• With: Neil Cavuto

    Don't look now, but we have our latest "gate."

    Now, I don't know where this "bridge-gate" swings, I do know that it won't be swinging long before another "gate" starts swinging.

    That's the thing about gates.

    Ever since Watergate, they just keep gating along.

    But at least Watergate made sense because Watergate was a real place.

    It was a scandal based on a break-in at the Watergate Complex in Washington, D.C.

    All these other gates?

    Watergate-wannabe-gates.

    And I say it's got to stop. If for no other reason, than a lot of these "gates" exactly roll off the tongue.

    Even when they kind of make sense.

    Like Iran-gate, when the media was looking into the Reagan administration selling weapons to Iran then diverting the proceeds to contra rebels in Nicaragua.

    Or Monicagate, when it was exploring Monica Lewinsky.

    And her relationship with a certain U.S. president.

    Then there was Memogate when the media was actually covering the media.

    And the scandal over a forged memo about George W. Bush's military record that ultimately cost Dan Rather his job.

    But sometimes these gates get silly.

    Like "Horse-gate" involving last year's meat scare in which horse meat was found in some frozen meat products.

    Or "selfie-gate", last month's fixation over President Obama's famous selfie at Nelson Mandela's funeral.

    Or "porn-gate" when the media was looking into charges SEC investigators were too busy looking at porn to bother looking at this guy Bernie Madoff.

    And don't even get me started on all these foreign gates.

    South Africa had its Muldergate, but at least that one was named after a very real defense minister Connie Mulder, charged with diverting funds.

    Or Canada's "Pastagate," perhaps one of the dumbest gates of all gate-dom. The Montreal government cracking down on an Italian restaurant for using words that didn't comply with Quebec's language laws. What were those words--calamari and pasta.

    I kid you not.

    Talk about cooking up a gate.

    How about we close all of these gates?

    Not the scandals. The gates to which we attach these scandals.
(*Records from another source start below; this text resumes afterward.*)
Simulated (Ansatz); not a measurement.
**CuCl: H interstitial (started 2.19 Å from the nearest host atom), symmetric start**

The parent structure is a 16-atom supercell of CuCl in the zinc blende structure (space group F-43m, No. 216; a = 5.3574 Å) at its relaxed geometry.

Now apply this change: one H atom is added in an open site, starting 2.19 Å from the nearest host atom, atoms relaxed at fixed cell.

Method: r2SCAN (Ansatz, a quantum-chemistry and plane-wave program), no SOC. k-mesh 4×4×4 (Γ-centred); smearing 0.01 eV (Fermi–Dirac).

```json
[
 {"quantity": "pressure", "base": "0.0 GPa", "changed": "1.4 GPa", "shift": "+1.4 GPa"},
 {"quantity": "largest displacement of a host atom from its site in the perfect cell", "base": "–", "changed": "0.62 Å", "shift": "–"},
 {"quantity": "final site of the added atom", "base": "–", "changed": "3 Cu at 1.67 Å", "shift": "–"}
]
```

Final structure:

    We instantly trivialize them when we do that. It's like "soap-opera-izing" them, throwing the same stupid suffix on all of them failing to distinguish them. And then I think we in the media fail to distinguish ourselves.

    We can do better.

    Because there's a big difference between a governor's staff creating a traffic jam.

    And Richard Nixon creating something that resembles a constitutional jam.

    I say, open up the investigations.

    And shut down the gates.

    And let us only show the facts that swing from there.